Like Screamtime, 1985's Night Train to Terror is a patchwork anthology, cobbled together Frankenstein-like, from trimmed-down versions of three other no-budget horror films. And one of those -– 1981's wonderfully titled Scream Your Head Off –- wasn't even completed. But while Screamtime manages to (mostly) rise above its mix-and-match origins, Night Train to Terror is an incoherent mess, made even more baffling by its wrap-around story, which features a debate between God (Ferdy Mayne of The Fearless Vampire Killers) and Satan (The Godfather's Tony Giorgio) discussing three stories to determine the fates of their protagonists. 

The stories are sloppy splatter nonsense –- Richard Moll of Night Court turns up as an attendant at an asylum whose job description seems to concern dismembering victims, and then appears in a completely different role opposite slumming Hollywood vet Cameron Mitchell in a segment about cults. Between the heavenly/diabolical debate and the horror stories, we're also treated to endless footage of a terrible pop-rock band performing the same song over and over. 

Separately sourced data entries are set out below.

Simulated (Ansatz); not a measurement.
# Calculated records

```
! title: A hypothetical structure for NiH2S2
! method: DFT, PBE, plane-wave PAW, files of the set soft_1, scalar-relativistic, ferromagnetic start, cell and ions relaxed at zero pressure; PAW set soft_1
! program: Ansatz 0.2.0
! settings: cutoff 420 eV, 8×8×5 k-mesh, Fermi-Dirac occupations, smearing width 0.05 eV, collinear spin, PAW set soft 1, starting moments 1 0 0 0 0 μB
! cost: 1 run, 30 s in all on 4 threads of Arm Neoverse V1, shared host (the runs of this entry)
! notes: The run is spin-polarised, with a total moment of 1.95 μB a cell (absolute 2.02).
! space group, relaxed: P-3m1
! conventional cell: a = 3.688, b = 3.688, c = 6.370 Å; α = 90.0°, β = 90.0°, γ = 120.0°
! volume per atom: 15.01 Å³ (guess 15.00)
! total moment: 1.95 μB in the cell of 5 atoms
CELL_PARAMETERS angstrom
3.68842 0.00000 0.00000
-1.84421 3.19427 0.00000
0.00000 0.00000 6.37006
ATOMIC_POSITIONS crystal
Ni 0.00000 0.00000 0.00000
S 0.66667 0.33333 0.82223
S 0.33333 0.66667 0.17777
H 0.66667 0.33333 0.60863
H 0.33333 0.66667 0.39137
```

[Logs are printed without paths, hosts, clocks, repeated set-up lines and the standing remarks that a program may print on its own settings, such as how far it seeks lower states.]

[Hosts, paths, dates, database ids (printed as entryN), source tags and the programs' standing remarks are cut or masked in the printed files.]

Night Train to Terror's script comes courtesy of screenwriter Philip Yordan, who won an Oscar for the 1954 western Broken Lance. No matter how far down the movieland ladder Mr. Yordan fell, he might be the only writer who can claim both an Oscar and a script about God, Satan, psycho, cultists, and a crappy rock band on a train (which crashes in the film's conclusion) as part of the same career.